Zeo Personal Sleep Coach Plus Guided Coaching
Posted 03/15/2010 at 9:49am
| by Zack Stern
Do you only get organized after dropping $300 at the Container Store? Do you work out because you paid your gym membership in advance? If so, Zeo could be your ideal new obsession. This sleep-monitoring tool is supposed to chart your nightly patterns and offer advice to improve your slumber. We think it works for the right audience. But those improvements come from Zeo’s common-sense tips (and that slightly guilty sense of needing to get a return on its hefty price) as much as they do from the technology itself.
To use Zeo, you wear a wireless headband sensor that rests tolerably on your skull, then snooze while Zeo transmits data to the base station about your state of sleep: awake, REM, light sleep, and deep sleep. In the morning, the Zeo crunches those details into a nonsensical ZQ score. A higher number means a better night’s sleep.

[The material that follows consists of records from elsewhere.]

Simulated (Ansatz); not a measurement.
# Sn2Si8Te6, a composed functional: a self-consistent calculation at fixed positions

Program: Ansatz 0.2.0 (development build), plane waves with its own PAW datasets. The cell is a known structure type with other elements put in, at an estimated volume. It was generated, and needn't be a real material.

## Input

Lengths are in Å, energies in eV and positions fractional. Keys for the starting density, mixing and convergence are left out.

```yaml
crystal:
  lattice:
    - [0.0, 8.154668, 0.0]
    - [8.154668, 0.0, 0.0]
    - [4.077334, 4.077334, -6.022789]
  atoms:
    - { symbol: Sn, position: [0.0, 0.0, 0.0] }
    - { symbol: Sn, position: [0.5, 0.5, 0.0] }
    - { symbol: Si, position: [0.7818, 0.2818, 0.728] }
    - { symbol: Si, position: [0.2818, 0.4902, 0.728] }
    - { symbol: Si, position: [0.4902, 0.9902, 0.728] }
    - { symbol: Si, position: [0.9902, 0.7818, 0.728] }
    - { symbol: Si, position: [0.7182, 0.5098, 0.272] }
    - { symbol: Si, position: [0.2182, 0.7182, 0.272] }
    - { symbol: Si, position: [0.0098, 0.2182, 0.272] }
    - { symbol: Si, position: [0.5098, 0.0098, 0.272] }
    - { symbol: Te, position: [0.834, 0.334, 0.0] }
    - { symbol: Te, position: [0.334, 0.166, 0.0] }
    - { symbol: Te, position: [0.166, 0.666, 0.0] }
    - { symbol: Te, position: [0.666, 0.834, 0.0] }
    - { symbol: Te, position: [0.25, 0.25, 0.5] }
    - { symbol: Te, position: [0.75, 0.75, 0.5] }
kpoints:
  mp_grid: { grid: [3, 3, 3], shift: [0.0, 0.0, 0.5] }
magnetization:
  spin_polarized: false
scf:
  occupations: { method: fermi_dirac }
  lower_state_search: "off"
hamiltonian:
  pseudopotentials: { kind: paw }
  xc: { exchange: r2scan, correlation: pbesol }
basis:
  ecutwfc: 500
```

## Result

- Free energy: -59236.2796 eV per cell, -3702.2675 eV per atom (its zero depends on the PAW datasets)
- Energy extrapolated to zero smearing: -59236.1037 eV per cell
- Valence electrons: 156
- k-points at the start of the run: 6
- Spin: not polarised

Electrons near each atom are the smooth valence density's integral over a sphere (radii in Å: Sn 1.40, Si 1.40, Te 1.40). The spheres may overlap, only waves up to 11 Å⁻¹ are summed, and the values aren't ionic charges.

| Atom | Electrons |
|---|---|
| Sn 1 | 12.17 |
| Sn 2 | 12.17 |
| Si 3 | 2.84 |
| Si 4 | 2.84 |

The headband transmits data to the base unit as you sleep.
Zeo tells you how many times you woke up, what percentage of time was deep sleep, and more--a stats nerd’s dream. We kept trying to earn higher scores, and we did feel more rested after achieving a new record.
But the Zeo’s best trick is its ability to chart details over time. Logging into the Zeo website, you answer questions about the prior night and your mood throughout the day. Did you drink caffeine late at night? Did you have a hard time going to sleep because a pet bothered you? Were you in a good mood during the day? The bundled Guided Coaching through the Zeo website compares these sorts of factors and offers tips. It’s kind of interesting, but much of the advice falls into the realm of “well, yeah, no kidding.” Don’t drink alcohol near bedtime if that disrupts your sleep--that kind of thing. So the Zeo isn’t magic. Its real power comes from feeling like you have to get something out of it; any actual sleep improvements come from your own efforts at personal change.
And the Zeo’s technology disappointed us in a few ways. You have to manually swap an SD card from the base station to your Mac to send data to the website--automatic uploading via Wi-Fi would have made a lot of sense. And I began to doubt the Zeo over time because it often missed times that I awoke, falsely reporting an undisturbed snooze the next morning.
You
can improve your sleep with the Zeo, but change will come from you as much as its technology. Plenty of them will end up tossed in the closet next to the Thighmaster and those subliminal learning tapes.
Zeo Personal Sleep Coach Plus Guided Coaching
COMPANY: Zeo
CONTACT: www.myzeo.com
PRICE: $349
REQUIREMENTS: Internet connection and web browser for online journal and coaching. The ability to sleep with something strapped to your head.

Generally seems to track sleep patterns. Offers advice for better rest. Backlit base-station clock gives many levels of brightness. Alarm option tries to rouse you when you're in light sleep for easier wake-up. Includes SD card reader.

Sometimes misreported our sleep state. Doesn't directly connect online. Doesn't support two people simultaneously. Rather basic advice can be dissappointing.